Over to the Tipitent and the set of the opening day belongs to thoroughly and enjoyably eccentric acoustic-monger Sam Amidon. The NYC-based folkie’s peculiar skill lies in his aversion to anything that traditionally makes for a good live performance, ignoring unignorable main stage sound-overflow, being generally unfocussed and distractible and enacting entirely disjointed snippets from a made-up film script. He’s kinda like the weird guy you might’ve made friends with in middle school, only to realise his parents believe in the ancient scrolls of Morlock Gwhylym… or whatever. “Shred!” he yells, incongruously, as if this were the height of normality, before diving into an only partially successful acoustic solo. We can’t shake the impression he’d be performing exactly the same set were he singing into his bedroom mirror or headlining the Woods Stage, which somehow makes it all the more special.
The Fall feel equally of a piece with the festival’s non-corporate (bring your own drink into the arena = godsend) vibes. But their Garden stage headline appearance is, dare I say, not quite my cuppa, and it’s with chasm-deep journo-guilt that I dart back to Woods to see out those sturdy international types Beirut. Backed by a sweep of veteran hostel enthusiasts and retired physics teachers, Zach Condon is a likable if uncommanding mainman, though the in-band equilibrium, ego-bereft, makes the almost Fratellis-alike singalong to ’Postcards From Italy’’s trumpet chorus communally warming.

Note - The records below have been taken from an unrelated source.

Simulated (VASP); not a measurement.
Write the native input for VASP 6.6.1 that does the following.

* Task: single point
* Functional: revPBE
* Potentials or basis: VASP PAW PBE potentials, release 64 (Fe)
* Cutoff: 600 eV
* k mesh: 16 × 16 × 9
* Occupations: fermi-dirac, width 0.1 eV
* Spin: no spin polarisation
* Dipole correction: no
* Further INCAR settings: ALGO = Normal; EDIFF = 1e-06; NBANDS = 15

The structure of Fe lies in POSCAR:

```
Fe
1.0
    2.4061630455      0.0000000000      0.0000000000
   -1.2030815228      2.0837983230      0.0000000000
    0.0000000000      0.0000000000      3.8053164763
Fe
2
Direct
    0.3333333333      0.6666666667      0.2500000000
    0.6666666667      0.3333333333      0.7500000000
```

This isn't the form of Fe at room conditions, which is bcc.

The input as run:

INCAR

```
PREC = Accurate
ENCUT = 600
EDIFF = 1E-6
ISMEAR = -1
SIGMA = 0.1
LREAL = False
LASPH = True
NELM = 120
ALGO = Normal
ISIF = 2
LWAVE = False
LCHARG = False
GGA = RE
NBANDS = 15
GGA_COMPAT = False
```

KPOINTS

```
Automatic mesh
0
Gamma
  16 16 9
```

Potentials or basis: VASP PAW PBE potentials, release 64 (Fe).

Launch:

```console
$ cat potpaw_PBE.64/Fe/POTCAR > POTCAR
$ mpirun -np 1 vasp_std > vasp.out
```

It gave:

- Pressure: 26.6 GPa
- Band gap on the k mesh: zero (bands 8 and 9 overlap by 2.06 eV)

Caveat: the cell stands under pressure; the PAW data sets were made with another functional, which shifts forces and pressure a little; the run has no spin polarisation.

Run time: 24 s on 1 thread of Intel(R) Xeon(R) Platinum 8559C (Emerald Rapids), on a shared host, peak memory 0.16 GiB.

It’s not until Saturday that the Big Top tent, camped up with a huge sunbeam disco ball, takes its first victims. First of these is Timber Timbre, who today sounds like he’s struggling for air underwater, rather than just wanting to be. Austra almost fall foul of the satge’s terrible sound, but with singer Katie Stelmanis dressed in sparkly jewels, opaque gold shirt and diamond-patterned tights gadding about the shop in brilliant fashion, the electro-spectacle is such that little else is of particular importance. In case you were wondering, though, Austra sound like Zola Jesus belting out banshee-warbles from beneath Elizabeth Frazer’s dark cloak of whomping reverb.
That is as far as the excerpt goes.